Reason of state and intelligence secrecy: The case of German intelligence legislation
Riese presented on 3 December 2018 the reason of state as the preservation of the state through exceptional measures.
This reason of state can be considered an authoritarian principle. This is illustrated by Machiavelli, for instance, as for him, the ruler’s power and state interest are the same thing. But this distinction is made in modern democracies.
Secrecy has always been a defining element in politics of reasons of state. And secrecy can be seen as an extraordinary measure through which to preserve the state. Intelligence agencies are classic examples of state secrecy.
In order to conduct her research, Riese did an empirical analysis of German plenary legislative debates, from 1998 to 2013. This long time frame was chosen in order to analyse plenary debates when different parties were in power. She also carried out an empirical analysis of interviews with experts, namely past and present Members of Parliament (MP) and executive employees. Each German state has its own “Lander agency”, but this study focuses only on the 3 federal intelligence agencies: domestic (VS), foreign (BND) and armed forces (MAD).
Two conceptions of secrecy
Riese identified two conceptions of secrecy as reason of state:
On the one hand, there is the concept of external integrity, where secrecy is needed to safeguard national security from external threats. On the other hand, there is internal integrity, where secrecy is necessary to safeguard the separation of powers, i.e. safeguard democracy itself.
External Integrity and National Security
Intelligence agencies are framed as needed for the state’s security and to defend against enemies. As such, they perform primarily a security function. The more concrete a threat, the more secrecy is accepted as a means. So terrorism is discussed as a specific danger that entails a need for secrecy.
However, in the plenary debates there is no explicit reference to ‘reason of state’. This concept of security and preserving the state is often framed as ‘public weal’ or ‘common good’.
This is also visible in the German classification rules. “Top secret” refers to secrets that are central to the state’s existence, or its vital interests. “Secret” refers to secrets that could pose a danger for the state or a Lander.
In the German plenary debates there are often references to average people as the justification for secrecy. MPs state that this secrecy is necessary and the average person does not mind it. This is coined as “sachpolitik” (fact-based policy), as they present secrecy as something that transcends politics and that is needed to guarantee security.
While generally agreed on, there are some disagreements in the Bundestag. Firstly, what exactly is public weal/common good? When is it at stake? Is security greater of a common good than other values such as privacy or transparency? Whose security is the common good -the state’s overall, or that of individual citizens? What measures does state security require?

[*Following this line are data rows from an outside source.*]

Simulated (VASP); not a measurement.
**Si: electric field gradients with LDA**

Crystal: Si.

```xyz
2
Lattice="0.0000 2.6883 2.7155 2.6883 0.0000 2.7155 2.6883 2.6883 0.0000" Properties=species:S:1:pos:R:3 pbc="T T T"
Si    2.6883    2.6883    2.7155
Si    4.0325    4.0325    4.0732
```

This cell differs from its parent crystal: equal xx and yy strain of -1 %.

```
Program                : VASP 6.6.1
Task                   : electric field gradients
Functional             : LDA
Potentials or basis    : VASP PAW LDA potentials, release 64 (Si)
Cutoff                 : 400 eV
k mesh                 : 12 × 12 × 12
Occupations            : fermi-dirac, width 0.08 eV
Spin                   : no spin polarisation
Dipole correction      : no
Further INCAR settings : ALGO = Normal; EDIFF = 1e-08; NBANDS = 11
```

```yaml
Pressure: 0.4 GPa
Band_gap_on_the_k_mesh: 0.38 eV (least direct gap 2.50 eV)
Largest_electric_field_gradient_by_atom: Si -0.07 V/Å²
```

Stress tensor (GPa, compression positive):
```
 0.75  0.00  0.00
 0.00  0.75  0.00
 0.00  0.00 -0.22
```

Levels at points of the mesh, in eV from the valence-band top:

Internal Integrity and Separation of Powers
This refers to secrecy as part of the integrity of the democratic state’s structure.
Kernbereich exekutiver Eigenverantwortung (core area of executive responsibility) – this was established as a constitutional argument by the constitutional court. It reflects certain areas that cannot be ‘intruded on’ by other branches or oversight committees.
The logic is that democracy requires a separation of powers, which means that each power is independent from each other, which in turn requires secret and inscrutable areas.
Limits of oversight committees is part of the kernbereich, and it helps institutions retain their identity. Some even consider kernbereich as a precondition for oversight – institutions need to be able to operate independently. MPs also defend the kernbereich – many stated that they should not gain executive responsibility by knowing certain things. The opposition claims that MPs are just hiding from criticism behind the kernbereich.
In a democratic context, claims for reason of state must be debated and decided upon. It must be procedurally ensured, for example through decision-making in parliament, oversight, legislation. This helps legitimate secrecy.
However, if secrecy is legitimated, and systematically integrated and normalized, then is it still an exceptional measure designed to preserve the state? Can it still be applied for the reason of state?